A bid by a consortium of financial heavyweights to buy and combine the TMX Group (X-T), the Alpha alternative trading system and the Canadian Depository for Securities (CDS) has cleared several key hurdles.
The Ontario Securities Commission (OSC) today approved the plans to create a combined exchange and clearing group, but imposed certain conditions on Maple. And the Competition Bureau issued a “no action letter,” meaning it won’t challenge the proposal at this time. Those approvals follow a final recognition order from Quebec’s regulatory authority, the Autorité des marchés financiers (AMF), that green-lighted the TMX takeover in May. AMF is expected to approve the group’s takeover of CDS shortly as well.
The plan by the Maple Group, which consists of several banks, pension funds and an insurance company, was put together last year to scuttle a merger between the London Stock Exchange Group (LSE-L) and the TMX Group.
While the Competition Bureau could still raise concerns later in the process, it noted that “serious competition concerns” it had previously raised regarding equities trading and post-trade services (including clearing, settlement and depository services), had been substantially mitigated through the OSC’s final recognition orders, issued today.
Those orders included a requirement that the original Maple Group investors make up no more than 50% of the Maple Group board. GMP Capital deputy chairman Kevin Sullivan was announced as a nominee to the board today, and at the same time GMP withdrew from the Maple Group to satisfy the OSC’s conditions regarding the board.

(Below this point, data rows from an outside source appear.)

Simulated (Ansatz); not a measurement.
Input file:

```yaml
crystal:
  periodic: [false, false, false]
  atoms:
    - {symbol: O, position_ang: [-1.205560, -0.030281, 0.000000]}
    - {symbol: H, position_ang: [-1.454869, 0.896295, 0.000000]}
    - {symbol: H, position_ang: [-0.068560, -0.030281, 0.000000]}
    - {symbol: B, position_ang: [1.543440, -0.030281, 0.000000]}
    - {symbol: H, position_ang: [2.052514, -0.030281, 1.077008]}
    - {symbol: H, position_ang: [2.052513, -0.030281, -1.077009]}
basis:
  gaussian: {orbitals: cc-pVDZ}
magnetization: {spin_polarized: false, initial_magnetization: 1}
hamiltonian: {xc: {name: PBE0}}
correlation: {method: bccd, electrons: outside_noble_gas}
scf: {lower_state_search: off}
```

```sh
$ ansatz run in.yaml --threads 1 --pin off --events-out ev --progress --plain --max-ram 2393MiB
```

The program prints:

After it completes the $3.8-billion TMX acquisition, the Maple Group intends to acquire Alpha Trading Systems (an alternative trading system) for $175 million and the CDS for $167.5. It announced those deals in April.
The plan to combine Canada’s stock exchange infrastructure, including the Toronto Stock Exchange, Toronto Venture Exchange, Montreal derivatives exchange, and the Alpha Trading Systems, as well as the CDS, the clearing and settlement agency for Canadian securities, has been criticized on the grounds it will create a monopoly.
Cindy Petlock, general counsel and corporate secretary for CNSX Markets, which operates the Canadian National Stock Exchange (an alternative to the TSX Venture exchange that typically lists smaller emerging and micro-cap companies) commented to the OSC that there hasn’t been enough meaningful debate about CDS moving from a cost-recovery model to a vertically integrated monopoly.
“Oversight, no matter how strong, is not as effective as the absence of the incentives for anti-competitive behaviour,” Petlock wrote in June. “Without using rules or fees as barriers, a clearing agency could simply prioritize its owners’ needs over those of competitors, and impact competition by decreasing efficiency in the provision of its services.”
Moreover, the fact that some of the country’s largest traders will own the merged monopolistic entity creates untold opportunities for conflicts of interest, real and perceived.
“The structure proposed by the Maple acquisition is fraught with conflicts of interest across every facet of the trading, clearing and settlement infrastructure of this country,” international brokerage firm ITG Canada wrote in a submission to the OSC in June. “The conflicts of interest of the original shareholders of Maple owning the exchanges and clearing entities are so great and probability of such conflicts arising so high, the Commission has been forced to create a governance and oversight structure which is extremely complex.”
ITG pointed out that this structure will mean new responsibilities for the OSC, and added costs of enforcement.
Responding to such concerns brought forward through the public comments periods, the OSC acknowledged that it will “require an increase in capacity and the capability to effectively manage the increased demands of oversight” of the Maple Group, and said it expects the associated costs to be borne by Maple Group through participation and activity fees, rather than by market participants generally. The regulator says enhanced oversight of Maple will include periodic oversight reviews, access to all information, external verification of certain information and processes, and a review of access to CDS by independent dealers.
The Maple Group, now consisting of Alberta Investment Management Corp., Caisse de dépôt et placement du Québec, Canada Pension Plan Investment Board, CIBC World Markets, Desjardins Financial Group, Dundee Capital Markets, Fonds de solidarité des travailleurs du Quebec, National Bank Financial, Ontario Teachers’ Pension Plan, Scotia Capital, TD Securities and the Manufacturers Life Insurance Co., bested the LSE’s $3.6-billion, mostly shares offer last year.
Maple has extended its $50 per share offer for TMX Group (it will pay cash for up to 80% of TMX shares) until July 31. TMX Group shares traded $1.60 or 3.4% higher this afternoon at $48.45. The company has 74.6 million shares outstanding.
The proposal still requires approvals from the British Columbia Securities Commission and the Alberta Securities Commission. The BCSC, which shares responsibility for regulating the Venture market with the ASC, is asking that at least 25% of the Maple board consist of directors with Canadian venture market expertise and experience.